“Superstar” Billy Graham (c) w/ The Grand Wizard vs. “The Living Legend” Bruno Sammartino w/ “Golden Boy” Arnold Skaaland for the World Wide Wrestling Federation Championship, Special Guest Referee Gorilla Monsoon – Madison Square Garden, August 1st, 1977
In 2013, after years disassociated from the organization he helped build, Bruno Sammartino was finally inducted into the WWE Hall of Fame and would appear in front of the crowd at Wrestlemania 29 the next day. This sticks out in my mind because I attended that Wrestlemania, got there early, and stood by one of the four entrances that the talent was using. Early is of course relative, and by the time I was there I only saw three wrestlers enter the building: Kofi Kingston, The Rock and Bruno Sammartino. I can’t honestly say that Sammartino has the kind of emotional effect on me that Randy Savage or Bret Hart did, but the same can’t be said for my father. The three names I heard most from him growing up were Antonino Rocca, Gorgeous George and, you guessed it, Bruno Sammartino. This connection made the moment something special and his Hall of Fame induction more than just another part of Wrestlemania’s pageantry. Sammartino was the physical embodiment of the company for nearly two decades, and probably should have been the first one in.
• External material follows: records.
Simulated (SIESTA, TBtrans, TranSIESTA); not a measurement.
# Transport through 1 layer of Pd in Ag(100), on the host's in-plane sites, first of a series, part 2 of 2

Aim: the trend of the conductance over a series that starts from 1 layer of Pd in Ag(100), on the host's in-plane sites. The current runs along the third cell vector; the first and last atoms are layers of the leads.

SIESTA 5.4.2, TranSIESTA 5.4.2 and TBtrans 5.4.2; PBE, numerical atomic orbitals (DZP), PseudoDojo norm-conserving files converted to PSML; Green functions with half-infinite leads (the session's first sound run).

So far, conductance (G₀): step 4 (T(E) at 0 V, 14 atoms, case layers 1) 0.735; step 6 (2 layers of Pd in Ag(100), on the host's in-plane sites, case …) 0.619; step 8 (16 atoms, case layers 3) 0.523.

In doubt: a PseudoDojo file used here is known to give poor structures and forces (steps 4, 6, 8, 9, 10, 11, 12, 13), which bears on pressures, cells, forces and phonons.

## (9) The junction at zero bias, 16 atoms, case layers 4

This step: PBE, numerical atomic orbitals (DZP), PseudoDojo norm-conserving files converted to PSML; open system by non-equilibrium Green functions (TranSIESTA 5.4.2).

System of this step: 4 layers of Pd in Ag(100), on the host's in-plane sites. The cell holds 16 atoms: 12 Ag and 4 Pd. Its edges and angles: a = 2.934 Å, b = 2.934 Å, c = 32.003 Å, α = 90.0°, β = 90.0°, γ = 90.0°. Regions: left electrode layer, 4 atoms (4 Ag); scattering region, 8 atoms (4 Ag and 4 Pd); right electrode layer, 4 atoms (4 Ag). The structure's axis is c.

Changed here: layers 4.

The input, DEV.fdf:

This match finds Sammartino at the end of his consistent run in the WWWF, holding the title for over eleven years, cumulatively. Having lost the title to the arrogant Graham in April of the same year, the pair had been feuding ever since. Sammartino would never regain the belt that he built, but this remains one of the most memorable moments in his illustrious career. Outside of the feud, another important plot point was added into the mix, Special Guest Referee Gorilla Monsoon. According to the informative commentary by Vincent K. McMahon, Monsoon volunteered for the role, so he could both handle the enraged superstars and allow the wrestlers to get a little more aggressive than they would normally be allowed to.
Boy do they.
Admittedly, matches in the seventies tended to be on the, uh, slow side. While they certainly provided the foundation for the style today, they don’t often match it. Here, that isn’t the case. Graham vs. Sammartino is a textbook example of not only how to utilize the groundwork you’ve laid, but how to make the most of the immediate premise as well. Monsoon was there to let the action go overboard, and it does. Don’t expect any moonsaults, but this match moves quick. There is a simple brutality to the action that works. These are heavyweights and you believe every move has a massive impact. Visually, both men appear as titans. Graham, perhaps more suited for the wrestling world a decade later, looks like a Masters of the Universe figure come to life, with the personality to match it. Bruno was the massive, former construction worker that he had always been. Nothing flashy, but as intimidating as his heelish foe. As mentioned, the two probably couldn’t win a sprint, but they sure could hit hard for the duration. Though Sammartino would soon shift to a part-time role, you don’t see it here.
This match, along with an excellent collection of the late Sammartino’s matches, is available on the WWE Network.